If your soreness keeps you from doing your everyday activities in the 24 to 48 hours after your workout, you are probably doing too much on your first day back to the gym. To avoid being overly sore, don't try to do the same workout you did when you were going to the gym regularly. To allow time for your body to adapt, scale back the amount of weight, the amount of reps, or even both. Doing a "cool down" routine after your workout will also help keep soreness at bay. Try walking for 10 minutes and doing some gentle stretching.
Whether you experience light or heavy soreness, the quickest way to alleviate the pain is to get the body moving again. While it might be tempting to stay stationary on the couch and wait for the soreness to go away, inactivity will actually keep your body sore for longer and make your muscles tighter. Instead, do a light workout such as walking, slow swimming, and gentle stretching. Or, you can do the warm-up routine you usually do before a heavy workout. This light activity will help increase the muscle temperature and blood flow, which will help your muscles recover and get you ready for your next regular workout.
Leslie McNab

Monday, October 4, 2010

A Journey of Strength: Mastering the Push Up

It amazes me how many athletes walk through my doors and are not able to do a basic Push Up with the correct movement pattern. I have been here for a year and have seen only two athletes reach 30 reps on our push up test. Last spring I had two offensive lineman come through who could not perform more than 5 Push Ups BETWEEN them. Their job as an offensive lineman is to block, push, and move their opponent's body. How can you ask these athletes to push their opponent's body-weight around when they can not push and control their own weight!

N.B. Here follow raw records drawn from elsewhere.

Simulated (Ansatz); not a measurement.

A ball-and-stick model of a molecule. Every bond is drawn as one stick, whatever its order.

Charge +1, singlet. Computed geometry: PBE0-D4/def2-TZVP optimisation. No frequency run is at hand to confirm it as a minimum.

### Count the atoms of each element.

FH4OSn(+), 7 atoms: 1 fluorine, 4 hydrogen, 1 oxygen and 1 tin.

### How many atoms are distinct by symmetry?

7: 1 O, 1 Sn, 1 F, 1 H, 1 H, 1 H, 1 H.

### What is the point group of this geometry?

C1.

We need to ask our selves are we progressing or regressing our athletes?

I ask this questions because so many strength programs involve around the "Big Three": Back Squat, BENCH PRESS, and Power Clean and they intend to neglect the efficiency of the movement patterns. My philosophy and progressions has always been to "master your body-weight before adding external resistance."

The inability to perform a Push Up with correct form could be a sign of structural weakness or movement dysfunction. Because of the influence of faulty mechanics have on performance and the prevalence of overuse injuries in sport and sport-specific training, athletes who have a faulty Push Up pattern should go through a proper program that progresses the athlete to perform a correct push up pattern.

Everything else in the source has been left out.